I live on America’s Pacific Northwest Coast. Like many tribes, the Native Americans of this area revered the eagle. The northern states area still retains the wide-open-spaces feel of the American Frontier. This is a land of powerful shamanistic beliefs. Coastal people believed the journey to the land of the dead took several days. And during my father’s journey to the afterlife, this eagle appeared on the day of his funeral. On the day he died, a hawk came to the beach. People had often described my Dad’s distinctive nose as a hawk-nose. The technical term is “aquiline” — eagle-like. A few days later the eagle appeared the day of my father’s funeral. It watched me as I built a small cairn of stones near the incoming tide. I prayed my father’s soul would find the peace he was denied in life. A shadow passed in front of me, as the tide toppled the stones. I looked up to see this great spirit soaring out over the open water. To indigenous people, the appearance of an eagle during prayers means the prayers were answered. That thought, more than anything, healed the wound to my heart left by father’s passing.
Before his eyesight and arthritic hands failed him, my father used to carve elaborate peace pipes. He studied the beliefs of the indigenous people of North America, especially the Plains Indians. My Dad could recount nearly verbatim stories from his large collection of history books. Pop was raised a Protestant and attended a religious high school. My family lineage includes many preachers, prophets and, if you go back far enough, saints. He told me the native peoples’ beliefs were born from their living close to nature. The stories differed from group to group, but overall the Great Spirit was the universal spiritual force watching over all life. We are part of nature and nature is part of us.

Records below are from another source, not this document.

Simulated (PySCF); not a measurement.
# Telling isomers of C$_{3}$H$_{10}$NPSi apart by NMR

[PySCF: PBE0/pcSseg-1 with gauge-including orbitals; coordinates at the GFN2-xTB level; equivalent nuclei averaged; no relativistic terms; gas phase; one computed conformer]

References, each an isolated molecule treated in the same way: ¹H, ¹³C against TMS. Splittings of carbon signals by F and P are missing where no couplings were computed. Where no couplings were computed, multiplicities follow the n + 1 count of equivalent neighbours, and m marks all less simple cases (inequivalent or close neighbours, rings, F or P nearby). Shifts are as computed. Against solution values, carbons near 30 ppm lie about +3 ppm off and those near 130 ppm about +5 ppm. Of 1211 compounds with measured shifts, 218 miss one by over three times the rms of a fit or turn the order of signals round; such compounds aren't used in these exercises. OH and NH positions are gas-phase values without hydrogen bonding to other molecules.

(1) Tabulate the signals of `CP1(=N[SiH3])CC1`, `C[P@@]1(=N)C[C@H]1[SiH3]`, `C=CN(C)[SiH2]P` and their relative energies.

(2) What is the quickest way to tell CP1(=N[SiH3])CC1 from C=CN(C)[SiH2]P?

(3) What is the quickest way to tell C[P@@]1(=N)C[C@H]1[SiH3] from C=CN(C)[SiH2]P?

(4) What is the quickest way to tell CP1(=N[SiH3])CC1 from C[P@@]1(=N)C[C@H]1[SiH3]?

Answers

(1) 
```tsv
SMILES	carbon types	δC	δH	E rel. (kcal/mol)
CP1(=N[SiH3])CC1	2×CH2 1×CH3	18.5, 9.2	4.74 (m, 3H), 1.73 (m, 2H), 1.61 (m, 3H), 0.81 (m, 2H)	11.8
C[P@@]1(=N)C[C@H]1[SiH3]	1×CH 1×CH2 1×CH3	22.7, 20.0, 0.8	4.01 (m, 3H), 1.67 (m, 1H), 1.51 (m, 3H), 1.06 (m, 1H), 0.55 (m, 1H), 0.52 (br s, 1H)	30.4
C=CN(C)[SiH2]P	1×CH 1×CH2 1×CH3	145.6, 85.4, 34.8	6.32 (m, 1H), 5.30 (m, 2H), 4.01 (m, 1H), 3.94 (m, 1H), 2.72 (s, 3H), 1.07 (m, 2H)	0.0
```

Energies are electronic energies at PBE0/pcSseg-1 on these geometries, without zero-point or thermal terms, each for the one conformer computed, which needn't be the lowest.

The Lakota people call the divine, or sacredness, residing in everything — Wakan Tanka (Wakȟáŋ Tȟáŋka ). Every living thing and every object has Wakan — sacred. Tanka — could be translated as Great. The great activist Russell Means said the term should be translated as “Great Mystery”. And it is the spirit of the Great Mystery that watches over me as I enter the place where the natural and spiritual realms intersect. The word mystery originated in the terms for mystical truth and hidden spiritual significance. My encounters with the beach eagle connect my spirit to my father who dwells in the Home of the Great Spirit.
Oh, Great Spirit, whose voice I hear in the wind, whose breath gives life to all the world.
Hear me; I need your strength and wisdom.
Let me walk in beauty, and make my eyes ever behold the red and purple sunset.
Make my hands respect the things you have made and my ears sharp to hear your voice.
Make me wise so that I may understand the things you have taught my people.
Help me to remain calm and strong in the face of all that comes towards me.
Let me learn the lessons you have hidden in every leaf and rock.
Help me seek pure thoughts and act with the intention of helping others.
Help me find compassion without empathy overwhelming me.
I seek strength, not to be greater than my brother, but to fight my greatest enemy, Myself.
Make me always ready to come to you with clean hands and straight eyes.
So when life fades, as the fading sunset, my spirit may come to you without shame.